Charlie Sheen in 9/11

Sixteen years later to the week the movie 9/11 directed by Martin Guigui will be released in both the USA and around the world (on 8 September in South Africa).  9/11 is based on an award winning stage play, Elevator, by Patrick Carson, and it tells the story of six people, five of whom are trapped in an elevator in the North Tower, and one of whom is a security worker in the building and their respective fates in this most memorable terrorist attack.

The story is not a particularly engaging one to anyone who knows the facts, so it becomes imperative that the audience cares about the characters in the building and particularly those in the elevator.  The humanisation or personalisation of people involved provides an opportunity to reflect how it was for the people trapped in the building, and perhaps event to reflect on how we might have felt in the same situation. However, I never particularly cared about the characters as individuals and this may be the single biggest weakness of the movie.

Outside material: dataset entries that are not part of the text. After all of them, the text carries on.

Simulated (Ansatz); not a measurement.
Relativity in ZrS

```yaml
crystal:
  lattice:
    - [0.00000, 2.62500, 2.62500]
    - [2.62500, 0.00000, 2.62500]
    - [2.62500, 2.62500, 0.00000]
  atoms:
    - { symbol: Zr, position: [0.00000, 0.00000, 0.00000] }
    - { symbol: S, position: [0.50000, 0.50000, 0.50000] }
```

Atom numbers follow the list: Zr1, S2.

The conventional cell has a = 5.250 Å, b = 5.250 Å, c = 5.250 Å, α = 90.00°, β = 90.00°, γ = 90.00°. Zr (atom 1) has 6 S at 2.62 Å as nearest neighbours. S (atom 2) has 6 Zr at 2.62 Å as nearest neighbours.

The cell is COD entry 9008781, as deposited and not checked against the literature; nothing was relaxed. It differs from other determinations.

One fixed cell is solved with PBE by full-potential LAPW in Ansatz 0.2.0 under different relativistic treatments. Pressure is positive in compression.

The movie begins with the home situations of the characters in an attempt to get the viewers to establish a bond with the characters.  Wood Harris as Michael, a bicycle messenger, sings “Happy birthday” to his young daughter.  A billionaire, Jeffrey Cage (Charlie Sheen) and his wife, Eve (Gina Gershon), are in the process of divorce negotiations in an office in the World Trade Centre.  Eddie (Luis Guzman), a maintenance man in the building is on his way to attend to a plumbing issue on the 42nd floor, while a young Russian girl, Tina (Olga Fonda) talks to her cat about freedom and starting a new life.  Metzie (Whoopi Goldberg) is one of the security officers in the building and her function is to monitor the situation in the building, including what happens in the elevators.

There is a sense of the macabre in watching this movie.  Almost as if one is gawking at the tragedy of the lives lost in that shocking, tragic event, much like people slowing down to determine what happened at the scene of an accident.  It is human nature to want to know, even if the story itself falls short of thrilling action.  At times I felt it was disrespectful to the memory of those who died there that day, particularly at the end when the involvement of a firefighter reminded us of those who made the ultimate sacrifice in their service to their city, country and fellow human beings.

If a lack of truly plausible characters is the movie’s greatest weakness, the most irritating thing about the movie is its ending.  It is an abrupt and inconclusive cut to black which is very unsatisfying and quite disturbing, and it left me both annoyed and needing resolution.

I am not sure this is a movie that adds anything to what is already available for one’s edutainment about the event.  It is simply too shallow, too facile, to touch one very deeply (oh, I did have a moment where the tears ran down my face, but I cry easily).  While I think that the movie stops short of actually being offensive to the victims and survivors of 9/11, it also falls short of creating characters which can become the face of the disaster for us to remember for a lifetime.

Many of the people who see the movie will be too young to have personal recollections of the events of  9/11.  They will draw their own conclusions of the events based on what they see in this movie.  Many of them will come away without enlightenment, and more importantly, without empathy for the innocent people caught up in that horrible day’s events.  That’s a whole new tragedy.

I enjoyed the movie on a superficial level and I give this movie a mediocre 6/10.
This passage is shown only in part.